Anthony C. Weagley, a vice president and Center Bancorp's treasurer, said the possibility of further interest rate hikes next year "forced us to accelerate some strategies to be defensive," on the balance sheet.

During the third quarter Center Bancorp's net interest margin fell 5 basis points from the second quarter and 35 basis points from a year earlier, to 2.88%.

The cash flow and other proceeds from the sale of investment securities will be used to fund loan growth and reduce the company's short-term borrowings, the company said. It said it expects to build interest-earning assets by 10% over the next 12 months.

Mr. Weagley said it will focus on increasing commercial loans.

The company guided analyst estimates lower; it now expects per-share earnings to range between 11 cents and 13 cents this quarter. For the year, it expects to earn between 60 cents and 63 cents per share.

Only two analysts cover the company. One had predicted 14 cents for the quarter and 64 cents for the year, the other 16 cents and 65 cents.

Center Bancorp, the parent company of the 14-branch Union Center National Bank in northern New Jersey, will not take a charge this quarter as a result of the rebalancing announcement.

But some other community banks have announced charges in tandem with restructurings this month.

On Dec. 9, ESB Financial Corp. of Ellwood City, Pa., said it had sold $75 million of adjustable and fixed-rate mortgage-backed securities and would use the proceeds to purchase a mix of higher-yielding fixed and adjustable-rate mortgages. The $1.8 billion-asset company expects to take a $2.5 million loss this quarter.

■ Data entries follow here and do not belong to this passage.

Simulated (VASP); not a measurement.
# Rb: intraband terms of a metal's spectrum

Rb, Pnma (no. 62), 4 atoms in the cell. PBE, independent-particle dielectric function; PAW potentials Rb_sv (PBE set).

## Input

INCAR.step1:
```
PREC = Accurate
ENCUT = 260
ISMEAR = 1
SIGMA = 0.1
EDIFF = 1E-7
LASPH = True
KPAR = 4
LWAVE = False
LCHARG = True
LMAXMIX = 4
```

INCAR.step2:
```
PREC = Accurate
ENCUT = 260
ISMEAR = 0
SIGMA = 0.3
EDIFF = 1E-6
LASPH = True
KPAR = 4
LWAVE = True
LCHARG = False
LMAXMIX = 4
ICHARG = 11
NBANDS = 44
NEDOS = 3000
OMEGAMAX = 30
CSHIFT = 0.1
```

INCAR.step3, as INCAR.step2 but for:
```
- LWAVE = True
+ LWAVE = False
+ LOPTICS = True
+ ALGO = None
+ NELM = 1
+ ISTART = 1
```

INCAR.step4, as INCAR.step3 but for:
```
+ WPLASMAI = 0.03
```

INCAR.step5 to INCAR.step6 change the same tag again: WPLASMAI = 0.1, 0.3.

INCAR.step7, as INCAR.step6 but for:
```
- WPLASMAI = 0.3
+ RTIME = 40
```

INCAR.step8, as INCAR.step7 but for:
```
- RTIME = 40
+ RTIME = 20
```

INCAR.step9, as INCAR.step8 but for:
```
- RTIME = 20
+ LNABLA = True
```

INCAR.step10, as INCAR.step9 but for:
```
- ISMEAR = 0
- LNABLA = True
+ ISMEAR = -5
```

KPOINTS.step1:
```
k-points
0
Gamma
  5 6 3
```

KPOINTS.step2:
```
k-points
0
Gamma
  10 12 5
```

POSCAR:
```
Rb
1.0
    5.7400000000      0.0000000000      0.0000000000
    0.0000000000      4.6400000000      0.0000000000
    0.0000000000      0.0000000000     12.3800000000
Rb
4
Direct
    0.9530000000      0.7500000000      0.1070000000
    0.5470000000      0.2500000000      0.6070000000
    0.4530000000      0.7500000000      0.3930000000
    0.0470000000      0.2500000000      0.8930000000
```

A day earlier F.N.B. Corp. of Hermitage, Pa. said it planned to sell $570 million worth of securities to pay down borrowings and invest in higher-yielding securities. The $5.7 billion-asset company will take an $11.2 million charge for the fourth quarter.

Also in early December, Banner Corp. of Walla Walla, Wash., said it expects to take an $8.9 million after-tax charge and report a net loss of $3.1 million to $3.6 million this quarter to pay down $200 million of debt. The $3.2 billion-asset company said that it was reducing its reliance on Federal Home Loan bank advances.

Chris Stulpin, an analyst at Cohen Bros. & Co., said that Center Bancorp's move will hurt the company for the next two quarters, but that it will ultimately benefit. Center is "trying to move the balance sheet from being liability-sensitive to something more neutral," he said.

Wilson L. Smith, an analyst at Boenning & Scattergood Inc. said Center Bancorp "has had a pretty large investment portfolio for a long time."

"They've managed it pretty well, but when the yield curve started to flatten out" the company shortened the duration of securities, he said.

Shares of Center Bancorp were up 0.1% in late trading Monday.